11.2 Is there a system of appeals against administrative decisions in terms of the relevant mining legislation?

Normally, subsoil users in Kazakhstan appeal against decisions of the State authorities only in cases related to environmental issues, customs and tax charges and termination of subsoil use contracts.

The appeal is made by filing a claim to a State court. There are four stages of court consideration, with the fourth being the Supreme Court of Kazakhstan.

The order of appellation is set out in the Civil Procedural Code.

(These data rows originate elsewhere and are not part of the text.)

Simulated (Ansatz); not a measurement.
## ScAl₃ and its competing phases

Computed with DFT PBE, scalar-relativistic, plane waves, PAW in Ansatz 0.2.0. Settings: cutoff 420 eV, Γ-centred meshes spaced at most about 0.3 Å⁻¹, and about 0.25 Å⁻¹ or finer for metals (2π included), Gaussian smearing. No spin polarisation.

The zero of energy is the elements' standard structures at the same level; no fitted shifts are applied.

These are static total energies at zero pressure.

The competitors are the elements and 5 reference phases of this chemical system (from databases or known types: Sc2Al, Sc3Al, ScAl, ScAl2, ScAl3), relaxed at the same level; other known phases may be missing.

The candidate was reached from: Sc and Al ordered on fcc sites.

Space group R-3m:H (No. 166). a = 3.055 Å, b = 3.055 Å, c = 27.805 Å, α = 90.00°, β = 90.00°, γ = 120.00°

In some subsoil use contracts there is a direct reference to the fact that any disputes are subject to resolution by foreign arbitration.

12 Constitutional Law

12.1 Is there a constitution which has an impact upon rights to conduct reconnaissance, exploration and mining?

According to the Constitution of the RoK, which is the main law in Kazakhstan, the land and its mineral resources, water, flora and fauna, and other natural resources are owned by the State.

Article 10 of the Subsoil Law states that, according to the RoK Constitution, the subsoil and useful minerals which are in it are under State ownership. State ownership of the subsoil shall be recognised as one of the component bases of the state sovereignty of Kazakhstan. The State shall ensure access to the subsoil on the bases, conditions and within the limits provided for by the Subsoil Law.

12.2 Are there any State investment treaties which are applicable?

Kazakhstan is a signatory to the New York Convention on the Recognition and Enforcement of Foreign Arbitral Awards and to ICSID. The Kazakhstan Parliament ratified ICSID on 9 July 2004, which entered into force on 6 December 2001, but has yet to ratify the New York Convention, although in practice it is recognised as binding.

Kazakhstan is also a signatory to bilateral investment treaties with more than 40 countries establishing guarantees for the protection of investment activities (see the list at the website of the Ministry of Foreign Affairs – www.mfa.kz). Texts of these treaties can differ in terms of defining an investor, an object of investment, protected rights of an investor, and the procedure of investment protection. However, all of the treaties stipulate the right of an investor to apply for international investment arbitration to protect their rights and investment.

13 Taxes and Royalties

13.1 Are there any special rules applicable to taxation of exploration and mining entities?

In addition to obligations to pay ordinary taxes and fees (e.g., VAT, corporate and individual income taxes, property tax, land tax, fees for exploitation of radiofrequency band, etc.), all exploration and mining entities are subject to taxation under section 11 (Taxation of Subsoil Users) of the Tax Code, comprising Articles 307-354.

Subsoil users shall carry out separate accounting related (i) for subsoil use activities, and (ii) for all other non-subsoil use activities (if any).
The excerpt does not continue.